On Wed, Jun 14, 2023 at 10:43:30PM -0700, Hugh Dickins wrote:
On Wed, 14 Jun 2023, Hugh Dickins wrote:
On Wed, 14 Jun 2023, Nathan Chancellor wrote:
I just bisected a crash while powering down a MIPS machine in QEMU to
this change as commit 8044511d3893 ("mips: update_mmu_cache() can
replace __update_tlb()") in linux-next.
Thank you, Nathan, that's very helpful indeed. This patch certainly knew
that it wanted testing, and I'm glad to hear that it is now seeing some.
While powering down? The messages below look like it was just coming up,
but no doubt that's because you were bisecting (or because I'm unfamiliar
with what messages to expect there). It's probably irrelevant information,
but I wonder whether the (V)machine worked well enough for a while before
you first powered down and spotted the problem, or whether it's never got
much further than trying to run init (busybox)? I'm trying to get a feel
for whether the problem occurs under common or uncommon conditions.
Ugh sorry, I have been looking into too many bugs lately and got my
wires crossed :) this is indeed a problem when running init (which is
busybox, this is a simple Buildroot file system).
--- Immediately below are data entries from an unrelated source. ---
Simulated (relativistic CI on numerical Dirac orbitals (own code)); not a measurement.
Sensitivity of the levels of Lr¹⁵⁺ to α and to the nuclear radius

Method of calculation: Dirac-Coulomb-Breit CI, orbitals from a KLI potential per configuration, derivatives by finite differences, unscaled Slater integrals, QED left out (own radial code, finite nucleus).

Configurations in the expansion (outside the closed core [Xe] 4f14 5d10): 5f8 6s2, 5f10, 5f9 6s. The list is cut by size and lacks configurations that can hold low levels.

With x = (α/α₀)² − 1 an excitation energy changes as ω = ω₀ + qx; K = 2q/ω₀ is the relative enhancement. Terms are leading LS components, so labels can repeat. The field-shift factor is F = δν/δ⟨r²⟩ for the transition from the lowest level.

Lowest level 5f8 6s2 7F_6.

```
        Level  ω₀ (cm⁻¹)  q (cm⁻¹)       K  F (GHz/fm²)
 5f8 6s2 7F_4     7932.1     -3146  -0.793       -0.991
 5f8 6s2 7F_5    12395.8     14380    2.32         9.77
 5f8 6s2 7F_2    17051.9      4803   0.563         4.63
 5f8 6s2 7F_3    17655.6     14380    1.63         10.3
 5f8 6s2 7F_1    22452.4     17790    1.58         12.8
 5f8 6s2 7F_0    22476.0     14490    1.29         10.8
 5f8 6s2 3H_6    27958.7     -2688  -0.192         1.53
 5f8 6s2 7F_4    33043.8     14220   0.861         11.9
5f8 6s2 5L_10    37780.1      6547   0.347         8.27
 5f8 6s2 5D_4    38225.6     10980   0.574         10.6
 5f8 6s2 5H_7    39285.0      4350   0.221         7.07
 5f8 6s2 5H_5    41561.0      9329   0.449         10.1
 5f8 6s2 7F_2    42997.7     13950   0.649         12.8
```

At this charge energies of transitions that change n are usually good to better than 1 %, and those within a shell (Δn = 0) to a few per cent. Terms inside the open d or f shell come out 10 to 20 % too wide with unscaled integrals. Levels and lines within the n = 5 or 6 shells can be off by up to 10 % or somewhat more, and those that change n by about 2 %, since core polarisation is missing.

Unfortunately, I can still
reproduce it with the existing fix you have for this change on the
mailing list, which is present in next-20230614.
Right, that later fix was only for a build warning, nothing functional
(or at least I hoped that it wasn't making any functional difference).
Thanks a lot for the detailed instructions below: unfortunately, those
would draw me into a realm of testing I've never needed to enter before,
so a lot of time spent on setup and learning. Usually, I just stare at
the source.
What this probably says is that I should revert most my cleanup there,
and keep as close to the existing code as possible. But some change is
needed, and I may need to understand (or have a good guess at) what was
going wrong, to decide what kind of retreat will be successful.
Back to the source for a while: I hope I'll find examples in nearby MIPS
kernel source (and git history), which will hint at the right way forward.
Then send you a patch against next-20230614 to try, when I'm reasonably
confident that it's enough to satisfy my purpose, but likely not to waste
your time.
I'm going to take advantage of your good nature by attaching
two alternative patches, either to go on top of next-20230614.
mips1.patch,
arch/mips/mm/tlb-r4k.c | 12 +-----------
1 file changed, 1 insertion(+), 11 deletions(-)
is by far my favourite. I couldn't see anything wrong with what's
already there for mips, but it seems possible that (though I didn't
find it) somewhere calls update_mmu_cache_pmd() on a page table. So
mips1.patch restores the pmd_huge() check, and cleans up further by
removing the silly pgdp, p4dp, pudp, pmdp stuff: the pointer has now
been passed in by the caller, why walk the tree again? I should have
done it this way before.
But if that doesn't work, then I'm afraid it will have to be
mips2.patch,
arch/mips/include/asm/pgtable.h | 15 ++++++++++++---
arch/mips/mm/tlb-r3k.c | 5 ++---
arch/mips/mm/tlb-r4k.c | 27 ++++++++++++++++++---------
3 files changed, 32 insertions(+), 15 deletions(-)
which reverts all of the original patch and its build warning fix,
and does a pte_unmap() to balance the silly pte_offset_map() there;
with an apologetic comment for this being about the only place in
the tree where I have no idea what to do if ptep were NULL.
I do hope that you find the first fixes the breakage; but if not, then
I hate to be the bearer of bad news but the first patch did not fix the
breakage, I see the same issue.
I even more fervently hope that the second will, despite my hating it.
Touch wood for the first, fingers crossed for the second, thanks,
Thankfully, the second one does. Thanks for the quick and thoughtful
responses!
Cheers,
Nathan